As the UW–Madison campus community remembers anti-apartheid icon and former South African President Nelson Mandela, who died last week at age 95, faculty and students with strong connections to the man and his country shared their reflections with Inside UW.

Bongani Mbatha, graduate student in the Department of African Languages and Literature

Photo: Bongani Mbatha

Bongani Mbatha

Nelson Mandela meant so many things to so many people. To black South Africans like myself, he meant hope. He gave us hope, for instance, that a black South African can study the arts, sciences, social sciences, or any other subject, at the university. During the apartheid era, black South Africans were allowed to study very few subjects; you could study to become either a teacher, or a nurse, or worse, a policeman.

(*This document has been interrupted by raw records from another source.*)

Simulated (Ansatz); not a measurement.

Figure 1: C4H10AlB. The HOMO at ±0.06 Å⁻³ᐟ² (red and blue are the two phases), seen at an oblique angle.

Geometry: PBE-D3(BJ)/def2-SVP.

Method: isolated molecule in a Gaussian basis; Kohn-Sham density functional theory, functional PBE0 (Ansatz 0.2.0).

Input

When Mandela obtained his law degree, his goal was to challenge the oppressive legal system, dominated by racist white men, which required black South Africans to carry identity books to work or even to walk in South African cities. As South Africans, together we say: “Hamba kahle Tata Mandela, uThixo akusikelele” (“Farewell Father Mandela, God bless you”).

Neil Kodesh, professor of African history and director of the African Studies Program

Photo: Neil Kodesh

Neil Kodesh

Like countless others, I reacted to the news of Nelson Mandela’s death last Thursday with an intense sense of grief and loss. I have a personal connection with South Africa and a longstanding interest in the country’s history: I was born in South Africa and lived there until the age of ten; my great uncle, Wolfie Kodesh, was a well-known South African Communist Party activist who hid Mandela in his apartment for two months in 1961; and I’m an historian of Africa. Yet I don’t think any of these personal or professional connections to South Africa account for my reaction to Mandela’s death.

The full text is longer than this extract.